Getting Started
===============

Installation
------------

Install ChoiceDesign from PyPI using pip::

    pip install choicedesign

Or, to install from source with Poetry::

    git clone https://github.com/ighdez/choicedesign.git
    cd choicedesign
    poetry install

Basic workflow
--------------

A ChoiceDesign session has six steps.

**1. Define attributes**

:class:`~choicedesign.expressions.Attribute` objects represent the columns of the
design matrix.  Each attribute has a name and a list of discrete levels::

    from choicedesign.expressions import Attribute, Parameter, ASC

    alt1_cost = Attribute('alt1_cost', [100, 200, 300])
    alt2_cost = Attribute('alt2_cost', [100, 200, 300])
    alt1_time = Attribute('alt1_time', [10, 20, 30])
    alt2_time = Attribute('alt2_time', [10, 20, 30])

**2. Define parameters**

:class:`~choicedesign.expressions.Parameter` objects carry a prior value used
to evaluate the D-error.  For models with alternative-specific constants use
:class:`~choicedesign.expressions.ASC` — these are automatically excluded from
the D-error computation::

    beta_cost = Parameter('beta_cost', -0.01)
    beta_time = Parameter('beta_time', -0.05)
    asc_1     = ASC('asc_1', 0.5)

**3. Write utility functions**

Utility functions are built by composing expressions with ordinary Python
arithmetic.  The result is passed to :meth:`~choicedesign.design.EffDesign.optimise`
as a dictionary keyed by alternative index::

    V1 = asc_1 + beta_cost * alt1_cost + beta_time * alt1_time
    V2 =         beta_cost * alt2_cost + beta_time * alt2_time

**4. Create the design object and generate an initial design**

:class:`~choicedesign.design.EffDesign` holds the design configuration.
:meth:`~choicedesign.design.EffDesign.gen_initdesign` generates a random
balanced starting point.  Optionally pass conditions that every row must
satisfy (see :doc:`concepts` for the condition syntax)::

    from choicedesign.design import EffDesign

    design = EffDesign(X=[alt1_cost, alt2_cost, alt1_time, alt2_time], ncs=18)
    init   = design.gen_initdesign(
        cond=['alt1_cost > alt2_cost'],
        seed=42,
    )

**5. Optimise**

At least one stopping criterion is required.  The algorithm keeps the best
design seen so far and prints live progress when ``verbose=True``::

    result = design.optimise(
        init,
        V={1: V1, 2: V2},
        time_lim=2,       # stop after 2 minutes
        verbose=True,
    )

    optimal_design, init_derr, final_derr, n_iter, util_balance = result

The return values are:

.. list-table::
   :header-rows: 1
   :widths: 25 75

   * - Value
     - Description
   * - ``optimal_design``
     - :class:`pandas.DataFrame` with a ``CS`` column and one column per attribute.
   * - ``init_derr``
     - Criterion value of the initial (random) design.
   * - ``final_derr``
     - Criterion value of the optimised design.
   * - ``n_iter``
     - Total number of algorithm iterations.
   * - ``util_balance``
     - Utility balance ratio (100 % = equal expected shares across alternatives).

**6. Optional: blocking**

:meth:`~choicedesign.design.EffDesign.gen_blocks` partitions the choice
situations into blocks while minimising the correlation between the block
column and all attributes::

    blocked_design, corr_history = design.gen_blocks(optimal_design, n_blocks=3)

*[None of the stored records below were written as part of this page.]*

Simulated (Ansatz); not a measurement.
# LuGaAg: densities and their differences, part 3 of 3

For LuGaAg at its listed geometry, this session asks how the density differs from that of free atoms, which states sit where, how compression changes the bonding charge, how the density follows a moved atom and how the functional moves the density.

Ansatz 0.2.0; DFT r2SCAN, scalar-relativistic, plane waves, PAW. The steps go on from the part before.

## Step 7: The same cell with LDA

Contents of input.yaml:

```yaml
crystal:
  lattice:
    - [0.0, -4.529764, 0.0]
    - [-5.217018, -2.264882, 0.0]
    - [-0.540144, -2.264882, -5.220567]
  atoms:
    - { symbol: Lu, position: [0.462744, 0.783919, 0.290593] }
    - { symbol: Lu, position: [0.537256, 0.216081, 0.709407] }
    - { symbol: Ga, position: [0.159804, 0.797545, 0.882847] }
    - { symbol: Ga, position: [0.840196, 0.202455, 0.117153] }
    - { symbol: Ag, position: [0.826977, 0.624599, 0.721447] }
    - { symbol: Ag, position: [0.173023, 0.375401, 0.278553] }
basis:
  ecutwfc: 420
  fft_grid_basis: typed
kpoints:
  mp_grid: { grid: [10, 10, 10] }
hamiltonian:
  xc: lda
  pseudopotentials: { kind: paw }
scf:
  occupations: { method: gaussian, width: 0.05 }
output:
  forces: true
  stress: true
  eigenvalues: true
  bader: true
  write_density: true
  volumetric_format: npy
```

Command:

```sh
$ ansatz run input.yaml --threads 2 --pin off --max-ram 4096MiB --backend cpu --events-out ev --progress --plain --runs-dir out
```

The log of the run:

**7. Optional: export to Excel**

:meth:`~choicedesign.design.EffDesign.export_design` writes the design to an
Excel file in the format seen by survey respondents — one row per attribute,
one column per alternative, one choice situation block per sheet.

Pass an ``attr_names`` dictionary that maps each internal column name to the
display label that should appear in the table.  Columns sharing the same label
are placed in the same row (one cell per alternative).  If the design was
blocked with :meth:`~choicedesign.design.EffDesign.gen_blocks`, one sheet per
block is created automatically::

    attr_names = {
        'alt1_cost': 'Cost',       'alt2_cost': 'Cost',
        'alt1_time': 'Travel time','alt2_time': 'Travel time',
    }

    # Unblocked design — single sheet
    design.export_design(optimal_design, attr_names, 'my_design.xlsx')

    # Blocked design — one sheet per block
    blocked_design, _ = design.gen_blocks(optimal_design, n_blocks=3)
    design.export_design(blocked_design, attr_names, 'my_design_blocked.xlsx')

    # With an opt-out alternative — adds a column with no attribute levels
    design.export_design(optimal_design, attr_names, 'my_design.xlsx', opt_out=True)

    # Custom alternative column headers
    design.export_design(
        optimal_design, attr_names, 'my_design.xlsx',
        alt_names=['Bus', 'Car'],
    )

**8. Optional: save the optimisation summary**

After calling :meth:`~choicedesign.design.EffDesign.optimise`,
:meth:`~choicedesign.design.EffDesign.export_output` writes a plain-text
summary of the run to a file.  The summary includes the design configuration,
stopping criteria used, initial and final criterion values, percentage
improvement, utility balance ratio, iteration count, and elapsed time::

    design.export_output('optimisation_summary.txt')

The file can be called any time after ``optimise()`` has been run.  Calling it
before raises a ``RuntimeError``.

Evaluating an existing design
------------------------------

:meth:`~choicedesign.design.EffDesign.evaluate` computes the criterion value
and utility balance for any design stored in a DataFrame::

    d_error, ub = design.evaluate(optimal_design, V={1: V1, 2: V2})